Postmortem


>This game was made in under a month so its not the most polished game out there but I do think I was able to realize a lot what I set out to do with this game so this will be a small reflection on the what I learned, what I accomplished and what I want to do better next time.

>The start: the whole idea of this game was spawned from an ideation session I had with a friend(the other name in the credits below, they were unable to actually participate due to circumstance) that I entered into a game jam with. It was also partly a way to vent the frustration and pressures of the last few years of university workloads. What better way to emulate the feeling of millions of deadlines and unsustainable multitasking then by making an office simulation game!

>The goals: I had been working on learning Unity and wanted to apply all the stuff I had learned so far to an actual game. I had also been very interested in VFX stuff as well as UI/UX design in games so the I thought it would be really fun if the UI/UX played a central role in how you interreacted with the mechanics of the game which is why I suggested the idea of making a faux desktop environment where our game would take place. To keep things manageable we wanted the mini-games to be relatively bare bones and easy to pick up.

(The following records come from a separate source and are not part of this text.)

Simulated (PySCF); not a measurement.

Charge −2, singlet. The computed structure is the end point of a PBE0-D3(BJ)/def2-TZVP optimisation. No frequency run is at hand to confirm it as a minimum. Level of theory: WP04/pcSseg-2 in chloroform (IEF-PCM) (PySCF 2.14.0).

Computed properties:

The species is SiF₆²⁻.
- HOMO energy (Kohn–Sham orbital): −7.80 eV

>Now with the context out of the way lets reflect. The highlight of this game was in my head from the get go supposed to be the visuals and the feel of navigating the space. I realized a couple days into dev that it would probably not be a very fun game and that making it fun would either require a decent amount of time balancing it or better designed minigames which also might take up more time to build. On that note I think I was able to do that aspect of the game justice. One of the small things Im a bit happy about is that do a lot of things move in the game their all animated through code rather then directly through animations with pretty much all of it done through the Lean Tween tweening library and rest done via shaders such as the animated background for the security game. The CRT effect was probably the most fun thing I worked on during the development of this game its a relatively simple custom shader that is run in the blit script as a post processing effect. It samples a scrolling simple noise using only the y coordinates of the input UV to generate scan lines, these scan lines re then added to another scrolling noise texture to generate the a mask which is we can interpolate to with the screen texture to give that noisy scan line effect. Adding a simple lens distortion and bloom using the built in post processing options for unity's URP gives completes the effect.

>Designing the graphic elements was interesting because though I have done bits and pieces before, I havnt really gone through the whole process of developing all a games assets so getting my hands dirty with Unity's art pipeline was fun.

>Its time for the bad. My biggest regret is that we over engineered the our solution for having minigames that would run in the back ground quite a bit by making them all play outside the view of our main screen and having them captured to a render texture which is then displayed in the windows of the game. This made input management really annoying particularly for UI because none of the input received could be used without first checking the active window and then transforming the input coordinate from desktop space to minigame space.  The other major shortcoming was that due to time limits I wasn't able to actually make a proper plan of attack in terms of architecture of the code base; I did a major refactoring pass halfway through which cleaned things up significantly but it devolved back into noodles a couple of days after.  The experience however was really useful because the refactoring pass helped reinforce some C# idiosyncrasies that I hadn't fully grasped. For example in order to organize the communications between the some of the Sub Manager classes and the objects they were responsible for I had to understand how C# actions worked which was very enlightening, I was able to add a lot of stuff to my tool set thanks to this which I wouldn't have needed while working on smaller stuff.  One other important thing I learned is that though the new input manager for unity is pretty cool and makes alot of stuff more streamlined, its a lot easier to use the old input system for games where inputs are really simple such as this game where effectively the whole thing runs through the mouse.